Sub-national Transport Body status – what this means for Transport for the North

Friday 17th March 2017

TfN Partner_Board sml

As the Secretary of State for Transport, Chris Grayling MP, has announced, Transport for the North is soon to make history as the first Sub-national Transport Body in England. As Chair of Transport for the North I’m very pleased with this news, but I’m also aware that this news on its own won’t mean much to most people! So I wanted to try to explain what this does actually mean and why it is good news for the North of England.

It’s been widely reported that spending on transport infrastructure in London is six times higher per person than transport infrastructure spending in the North. There are some very good reasons for this: population density is higher in the London area, so the challenges of moving people around can be greater; and London is a highly productive economic asset and that economic productivity needs to be supported.

Yet the way in which transport spending has traditionally been prioritised can lead to the North missing out. One of the ways that schemes are evaluated is on value for money. If you’re proposing an infrastructure investment in an area that already has a strong economy, which is going to be further supported by the new infrastructure, it’s much easier to see it as a sound investment. But if you are looking to transform the economy in an area that has been underperforming for decades it’s harder to make the case using traditional measurements.

It’s long been known that transport can drive economic growth. Here in the North it was canals or early railways that made it easier to transport people and goods between the mills and mines and metropolises of the region, enabling the industrial revolution.

But, as the Northern Powerhouse Independent Economic Review which we published last year highlighted, for at least the last three decades there has been a persistent economic gap between the North and the rest of England. No one northern city or area can on its own be productive enough to turn around the decades of economic underperformance. But, by connecting the North with rapid and reliable transport links, we can create a powerhouse of nearly 16 million people which is greater than the sum of its parts. Leaders across the North are agreed on the importance of this and are ready to make a forceful case for the investment needed to drive a transformation in our economy.

Transport for the North represents an historic opportunity. For the first time, civic and business leaders from every part of the North have come together to identify and agree upon the gaps in infrastructure that are holding the region back. Our Partnership Board is made up of representatives from all the local transport authorities across the North alongside representatives from the region’s Local Enterprise Partnerships. Sitting alongside us are the national transport delivery bodies: Highways England, Network Rail and HS2 as well as the Department for Transport.

We have been working together for the last two years and much progress has already been made. This announcement from the Secretary of State for Transport both recognises the progress we already have made and starts to allocate us the powers we will need to deliver our ambitious plans.

Once we become England’s first Sub-national Transport Body, we will be a statutory partner in both road and rail investment processes in the North of England. This means that the long-term plans we are currently developing to link the economy of the North will form the priorities for Highways England and Network Rail’s future investment programmes.

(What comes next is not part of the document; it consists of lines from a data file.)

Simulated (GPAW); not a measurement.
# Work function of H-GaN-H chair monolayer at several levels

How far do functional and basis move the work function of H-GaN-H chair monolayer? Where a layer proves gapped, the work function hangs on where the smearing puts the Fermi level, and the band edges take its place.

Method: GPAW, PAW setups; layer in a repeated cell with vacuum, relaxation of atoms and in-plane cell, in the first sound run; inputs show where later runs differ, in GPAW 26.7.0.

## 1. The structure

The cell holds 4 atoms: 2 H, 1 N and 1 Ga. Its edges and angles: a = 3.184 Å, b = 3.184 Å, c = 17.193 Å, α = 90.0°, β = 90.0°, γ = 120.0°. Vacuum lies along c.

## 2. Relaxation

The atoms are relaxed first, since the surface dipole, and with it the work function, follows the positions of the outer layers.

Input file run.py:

We will also be given powers under the Transport and Works Act, which will enable us to promote, coordinate and fund local transport schemes. And we’ll have the powers to deliver a smart and integrated ticketing system across the North – our Smart North system is already under development, with the first phase starting to be rolled out later this year.

Possibly most importantly, becoming a Sub-national Transport Body will make us a formal, legal entity and a formal partner of the Government of the day. For the first time, a united North of England will have a say in the transport priorities which can transform the fortunes of the whole region for the long term.

As the organisation’s independent Chair, I’m looking forward to working with the Partnership Board over the coming months as we reach a formal agreement with the Government, with the aim that we will be England’s first Sub-national Transport Body by the end of this year.